Renewable energy development company RES is due to submit two separate proposals to Rutland County Council for installing nine wind turbines and creating a solar farm on the former Woolfox Lodge airfield, near Stretton.
Previous plans had been for 14 wind turbines on the site just off the A1 which, the Hertfordshire-based company said, had been scaled back following public consultation.
A spokesman said: “RES believes this solution balances the national need to generate more renewable electricity while minimising local impacts. The idea of combining them is to optimise the sites capabilities.”
The solar farm will be spread over 67 hectares and the wind turbines will have a maximum tip height of 130m (427 ft).
RES expects the renewable electricity it generates to meet the average needs of almost 90 per cent of all the homes in Rutland.
But nearby residents, who formed the Woolfox Windfarm Action Group when the original plans were proposed, say the “massive wind turbines will be up for generations and not contribute much”.
They say the turbines will be seen from as far away as Rutland Water, and would ruin the look and feel of the villages that have been classed as conservation areas and which Rutland County Council has classed ‘particularly attractive countryside’.
Chairman of the action group Colin Ashpole said: “We are not against renewable energy, but this will be the largest industrial development in Rutland since the reservoir and will remain in place for a generations.
“Rutland owes the success of its tourism – worth some £93 million to the local economy – to its two market towns, rolling countryside and picturesque villages, as well as water sports, bird watching, heritage, walking and cycling.
“The construction of massive turbines, visible for up to 20 km will directly endanger jobs in tourism and runs counter to Rutland County Council strategy.”
Mr Ashpole said their main objection was against wind turbines which are “noisy, kill birds and damage the landscape” and as solar panels don’t pose the same threats, not all residents were opposed to them.
The campaigners fear the turbines and the cables that connect them to the substation at Stamford will be a blight on the landscape.
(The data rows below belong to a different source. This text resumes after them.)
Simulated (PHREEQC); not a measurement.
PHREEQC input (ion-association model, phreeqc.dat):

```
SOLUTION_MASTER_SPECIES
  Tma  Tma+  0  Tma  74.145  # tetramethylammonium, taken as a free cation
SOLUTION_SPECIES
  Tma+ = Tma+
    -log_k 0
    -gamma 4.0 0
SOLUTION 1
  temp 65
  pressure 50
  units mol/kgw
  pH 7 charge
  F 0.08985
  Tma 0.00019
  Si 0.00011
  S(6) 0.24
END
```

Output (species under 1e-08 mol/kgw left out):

The decision on whether the connection will be made via underground cables, overhead lines or a mixture of the two is still being discussed with the network operator Western Power Distribution.
The Campaign to Protect Rural England does not favour wind turbines where it “ruins people’s experience of countryside and landscape” and is opposed to agricultural land being replaced with solar farms, a spokesman said.
It is of the view that Rutland, which gave up 3,000 acres of its countryside for a reservoir in the 1970s, is again being asked to give up “a substantial chunk” of its countryside for a wind farm.
RES will submit its two planning applications to Rutland County Council in the coming days.
Whether they will be decided by the local authority or at a national level will depend on how the application is perceived, the spokesman said.
Applications where the capacity exceeds 50 megawatts of renewable electricity are classed as a Nationally Significant Infrastructure Proposal and decided by the Government’s planning inspectorate. Below that capacity the decision is taken locally.
The spokesman for RES said: “We have prepared two separate planning applications for the wind turbines and the solar panels.
“Whether it is treated as two applications or a single proposal is a decision that Rutland County Council will make.
“We have been advised to carry on treating it as two separate proposals.”
A spokesman for Rutland County Council said they were expecting the application soon and planning officers will make their recommendation on whether it can be decided locally or nationally once they have looked at it.